The end of an era? The little boy on the left starting his reception class with a big smile and a neat uniform. The young man on the right, at the end of Year 11, aged 16, with a wry smile, a smart dinner suit, hands in his pockets…and a lot more hair. And look, old kitchen and new kitchen!
Last night was Prom night and, for most young people in the UK now, this has become a big event. It’s at times like this I’m glad I have a son, as the expense was purely hiring the dinner suit. Talking to mums of girls, the costs can spiral with frocks, hair-dos, shoes, make-up and jewellery, for what is, as Rory said this morning, “a hyped up school disco”.
Rory’s Prom is a joint event in Spalding for the four main secondary schools in the town. Rory thankfully wanted little fuss: no limo or quirky means of transport. Can we just drop him and his mates near the entrance and he can walk in? Well we nearly ended up in the procession and quickly managed to turn off and park, which was just as well as Dougie wasn’t dressed as a chauffeur and the car wasn’t exactly showroom clean. So we parked up, the boys tipped out, and we watched the procession. Limos, sports cars, old buses, scooters, a Hell’s Angels type entourage, a shopping trolley, tractors, horse and carriage and the Mystery Machine complete with Scooby-Doo in the front seat. It must have taken about an hour and a half for all the vehicles to drive into the venue, drop off, photos, then off again.

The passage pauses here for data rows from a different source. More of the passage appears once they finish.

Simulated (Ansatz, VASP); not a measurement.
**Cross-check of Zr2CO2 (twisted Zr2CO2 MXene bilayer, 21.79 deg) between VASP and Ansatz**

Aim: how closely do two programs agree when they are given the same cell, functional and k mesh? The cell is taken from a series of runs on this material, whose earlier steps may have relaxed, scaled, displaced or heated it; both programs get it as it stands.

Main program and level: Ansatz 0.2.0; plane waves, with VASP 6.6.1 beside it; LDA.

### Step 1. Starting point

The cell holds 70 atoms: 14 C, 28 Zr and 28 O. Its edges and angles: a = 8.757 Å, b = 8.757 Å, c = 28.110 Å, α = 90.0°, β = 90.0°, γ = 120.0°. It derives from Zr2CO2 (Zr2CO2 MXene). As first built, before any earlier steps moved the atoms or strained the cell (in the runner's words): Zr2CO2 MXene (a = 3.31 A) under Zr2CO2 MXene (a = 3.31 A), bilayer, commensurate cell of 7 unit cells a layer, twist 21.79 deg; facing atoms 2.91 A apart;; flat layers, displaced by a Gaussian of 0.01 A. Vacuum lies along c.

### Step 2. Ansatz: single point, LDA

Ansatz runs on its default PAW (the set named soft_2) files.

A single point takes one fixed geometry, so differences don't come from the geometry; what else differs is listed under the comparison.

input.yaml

A few hours at the prom and a quick change for the ‘after-prom party’. More worry as my son and his friends assured me they were ‘on the list’ for a huge party at a friend-of-a-friend. Two very tolerant, some might say crazy parents, had set up marquees and a band for an all-nighter.
My son eventually returned home at 8am; picked up by his friend’s mum who offered to do that part of the taxi service. We had experienced torrential rain all day until about 5pm last night when the gods were kind and offered us some sun, but of course it was soaking wet underfoot, so Rory came home caked in mud. A shower, quick breakfast and bed, where, at 1pm now, he remains.
My baby is safe and sleeping and I can breathe a sigh of relief.